Reputation: 11032
I have encountered a peculiar problem working with Kafka consumers. When I have a topic with a number of partitions, and a consumer group, the consumption eventually becomes unbalanced if consumer number is less than partition number. For example, if I have 8 partitions and 4 consumers, I see something like this:
Client Partition Lag
C1 P0 1000000
C1 P1 1000000
C2 P2 0
C2 P3 0
C3 P4 1000000
C3 P5 1000000
C4 P6 0
C4 P7 0
So some clients have zero lag and are doing nothing, and some have large lag and are working hard but are left behind. Note that I could of course have 8 clients, but given the workload I don't need 8 clients, I need only four, it's just that Kafka allocates partitions in a way that in fact only two of the four can work. I could also allocate partitions manually but that would complicate the application logic a lot, I'm quite happy with using Kafka consumer group capabilities, except for this one annoying balance problem.
So, I wonder if there are any means to automatically adjust for this - i.e. somehow reassign the clients in a way that would distribute the work equally. I know there was a proposal for something like that but it seems like nothing is happening there. So I wonder if there's any way to do it automatically within existing means. I am using kafka-python
driver now, so ideally the solution would be implementable in Python, without requiring to move all the system to Java.
Upvotes: 2
Views: 308
Reputation: 392
Unfortunately, there is no way to guarantee absolute balance and you would need to manually configure the partition assignment for each consumer in the consumer group.

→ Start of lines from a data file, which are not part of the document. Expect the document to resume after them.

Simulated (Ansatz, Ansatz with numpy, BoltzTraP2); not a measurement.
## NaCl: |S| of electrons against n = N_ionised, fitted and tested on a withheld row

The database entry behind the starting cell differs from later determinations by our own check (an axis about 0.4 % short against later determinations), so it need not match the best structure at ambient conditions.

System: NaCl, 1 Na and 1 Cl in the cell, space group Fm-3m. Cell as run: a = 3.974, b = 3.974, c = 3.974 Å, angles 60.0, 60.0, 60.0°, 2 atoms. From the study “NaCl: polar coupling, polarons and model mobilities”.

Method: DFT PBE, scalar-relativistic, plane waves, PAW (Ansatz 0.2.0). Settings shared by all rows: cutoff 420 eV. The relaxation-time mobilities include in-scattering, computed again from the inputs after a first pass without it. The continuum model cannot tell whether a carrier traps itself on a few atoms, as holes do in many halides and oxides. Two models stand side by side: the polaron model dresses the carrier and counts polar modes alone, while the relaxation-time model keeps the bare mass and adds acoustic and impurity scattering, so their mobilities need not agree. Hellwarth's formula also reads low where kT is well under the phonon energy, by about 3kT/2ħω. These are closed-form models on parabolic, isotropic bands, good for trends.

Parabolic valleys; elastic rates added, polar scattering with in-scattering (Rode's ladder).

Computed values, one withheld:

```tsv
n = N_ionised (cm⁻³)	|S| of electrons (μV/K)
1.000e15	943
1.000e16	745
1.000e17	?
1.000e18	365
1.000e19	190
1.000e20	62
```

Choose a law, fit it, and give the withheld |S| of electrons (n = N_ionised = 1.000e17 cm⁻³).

If you are using the kafka-python driver, it could be something like the example below…
>>> # manually assign the partition list for the consumer
>>> from kafka import TopicPartition
>>> consumer = KafkaConsumer(bootstrap_servers='localhost:1234')
>>> consumer.assign([TopicPartition('foobar', 2)])
>>> msg = next(consumer)
See link here for more: https://kafka-python.readthedocs.io/en/master/
This second link provides a good overview of the different partition assignment strategies but please be aware that the examples are in Java: https://medium.com/streamthoughts/understanding-kafka-partition-assignment-strategies-and-how-to-write-your-own-custom-assignor-ebeda1fc06f3
Hope that helps and if you need any more detail please comment!
Upvotes: 1